In this  March 19 file photo, a notebook of British mathematician and pioneer in computer science, Alan Turing, the World War II code-breaking genius, is displayed in front of his portrait during an auction preview in Hong Kong. (Kin Cheung / Associated Press)
By Jill Lawless Associated Press

LONDON – Thousands of men who were convicted under now-abolished British laws against homosexuality are to receive posthumous pardons, the government announced Thursday. Those who are still alive can will be eligible to have their criminal records wiped clean.

The Ministry of Justice said the pardons apply to men convicted for consensual same-sex sexual relations before homosexuality was decriminalized several decades ago. Men living with convictions can apply to the government to have their names cleared.

Justice Minister Sam Gyimah said the government was trying “to put right these wrongs.”

“It is hugely important that we pardon people convicted of historical sexual offenses who would be innocent of any crime today,” he said.

Calls for a general pardon have been building since World War II codebreaker Alan Turing was awarded a posthumous royal pardon in 2013.

The computer science pioneer helped crack Nazi Germany’s secret codes by creating the “Turing bombe,” a forerunner of modern computers. His work helped shorten World War II, and he was an innovator of artificial intelligence.

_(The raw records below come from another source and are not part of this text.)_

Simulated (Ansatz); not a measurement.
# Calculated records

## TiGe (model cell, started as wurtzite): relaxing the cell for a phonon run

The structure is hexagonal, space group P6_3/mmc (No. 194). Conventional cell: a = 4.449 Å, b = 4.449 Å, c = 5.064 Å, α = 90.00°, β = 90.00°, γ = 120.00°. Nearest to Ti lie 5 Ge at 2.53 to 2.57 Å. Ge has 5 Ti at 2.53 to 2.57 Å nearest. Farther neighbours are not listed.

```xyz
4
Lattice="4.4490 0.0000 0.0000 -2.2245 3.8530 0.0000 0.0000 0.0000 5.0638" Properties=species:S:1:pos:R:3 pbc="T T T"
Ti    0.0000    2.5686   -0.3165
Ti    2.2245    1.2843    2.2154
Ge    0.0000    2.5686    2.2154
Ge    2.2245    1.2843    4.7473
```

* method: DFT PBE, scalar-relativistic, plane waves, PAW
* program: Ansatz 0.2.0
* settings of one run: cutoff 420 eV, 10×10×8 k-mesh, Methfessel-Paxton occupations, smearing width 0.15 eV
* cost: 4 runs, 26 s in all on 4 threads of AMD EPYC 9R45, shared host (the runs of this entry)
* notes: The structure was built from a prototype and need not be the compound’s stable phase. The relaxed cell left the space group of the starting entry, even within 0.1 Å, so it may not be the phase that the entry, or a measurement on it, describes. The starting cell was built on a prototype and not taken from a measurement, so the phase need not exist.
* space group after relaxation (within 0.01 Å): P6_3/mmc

After the war, Turing was prosecuted for having sex with a man, stripped of his security clearance and forcibly treated with female hormones. He died in 1954 at age 41 after eating an apple laced with cyanide.

Sex between men remained illegal in England until 1967 – and even later in Scotland and Northern Ireland. The age of consent for gay people was not lowered to 16, the same as for heterosexuals, until 2001.

Many gay rights campaigners welcomed Thursday’s announcement. But some said the government should go further and issue a blanket pardon, rather than making men apply individually to have their criminal records vacated.

Others said they wanted an apology, not a pardon.

“To accept a pardon means to accept that you were guilty. I was not guilty of anything,” said 94-year-old writer George Montague, who was convicted of gross indecency – then a commonly used charge for sex between men – in 1974.

“I think it was wrong to give Alan Turing, one of the heroes of my life, wrong to give him a pardon,” Montague told the BBC. “What was he guilty of? Being born only able to fall in love with another man.”